Accessing data at an NSF center from a home or campus
Using the GFFS Sarah and her students can export their home directories or scratch directories at TACC into the global namespace. They can then mount the GFFS on their Linux workstations and on their cluster nodes. This permits them to directly edit, view, and visualize application parameter files, input files, intermediate files, and final output files directly from their desktop. Further, they can start local applications that can monitor application progress (by checking for files in a directory, or scanning an output file) all in real time against the actual data at TACC. There is no need to explicitly transfer (copy) files back and forth, nor is there any need to keep track of which version of which file has been copied –consistency with the data at TACC is assured.
Accessing data on a campus machine from an NSF center
Similarly, Sarah and her students can directly access files on their clusters and desktops at Big State U. directly from the centers. This means they can keep one set of sources, makefiles, and scripts at Big State U., and compile and execute against them from any of the NSF service providers. For example, suppose that Sarah’s group keeps their sources and scripts in the directory /home/Sarah/sources on her departmental file server. She, could export /home/Sarah/sources into the GFFS and access it in scripts or at the command line from any of the service providers. Any changes made to the files, either at Big State U, or at any of the service providers, will be immediately visible to GFFS users, including her own jobs and scripts running at Big State U or any of the service providers1 .
Next, consider the case when Sarah’s lab has an instrument that generates data files from experiments and places them in a local directory. As is so often the case, suppose the instrument comes with a Windows computer onto which the data is dumped. Sarah could export the directory in which the data is placed by the instrument, e.g., c:\labMaster-1000\outfiles into the GFFS. The data will then be directly accessible not only at her home institution, but also at the service providers, without any need to copy the data explicitly.

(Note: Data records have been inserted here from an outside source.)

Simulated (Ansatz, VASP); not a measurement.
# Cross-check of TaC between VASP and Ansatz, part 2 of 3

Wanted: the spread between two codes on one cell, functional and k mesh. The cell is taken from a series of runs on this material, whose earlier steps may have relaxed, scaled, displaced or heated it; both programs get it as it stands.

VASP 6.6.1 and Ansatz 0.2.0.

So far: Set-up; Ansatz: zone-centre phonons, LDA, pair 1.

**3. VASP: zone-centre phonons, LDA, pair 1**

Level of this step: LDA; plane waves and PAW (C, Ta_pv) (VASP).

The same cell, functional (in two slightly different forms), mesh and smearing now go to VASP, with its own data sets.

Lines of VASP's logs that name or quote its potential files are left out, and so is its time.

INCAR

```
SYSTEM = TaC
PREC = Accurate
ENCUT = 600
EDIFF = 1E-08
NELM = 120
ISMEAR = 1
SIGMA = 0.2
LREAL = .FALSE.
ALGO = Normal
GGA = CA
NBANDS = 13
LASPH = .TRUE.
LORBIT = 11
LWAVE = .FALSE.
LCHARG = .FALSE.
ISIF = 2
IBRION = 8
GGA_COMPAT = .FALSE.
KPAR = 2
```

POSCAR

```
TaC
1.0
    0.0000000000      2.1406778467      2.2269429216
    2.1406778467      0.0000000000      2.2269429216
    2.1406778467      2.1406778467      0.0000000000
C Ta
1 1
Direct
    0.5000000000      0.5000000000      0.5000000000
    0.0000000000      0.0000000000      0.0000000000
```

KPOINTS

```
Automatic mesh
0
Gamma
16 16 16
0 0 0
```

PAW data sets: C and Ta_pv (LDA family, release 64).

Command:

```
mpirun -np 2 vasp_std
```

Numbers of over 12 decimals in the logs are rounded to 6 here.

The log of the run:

Sharing data with a collaborator at another institution
Finally consider the case of a multi-institution collaboration in which Sarah is collaborating with a team led by Bob at Small-State-U. Suppose Bob’s team is developing and maintaining some of the applications used in the workflow. Suppose that Bob’s team also needs to access both Sarah’s instrument data as well as the data her team has generated at TACC. First, Bob can export his source and binary trees into the GFFS and give Sarah and her team access to the directories. Sarah can similarly give Bob and his team access to the necessary directories in the GFFS. Bob can then directly access Sarah’s data both at Big-State-U and at TACC. An interesting aspect is that, Bob accessing Sarah’s data at Big-State-U, and Sarah accessing Bob’s code at Small-State-U does not necessarily involve XSEDE at all though they are using the XSEDE-provided GFFS as a medium.
1 Access from login nodes is assured. The GFFS is not always accessible from the compute nodes.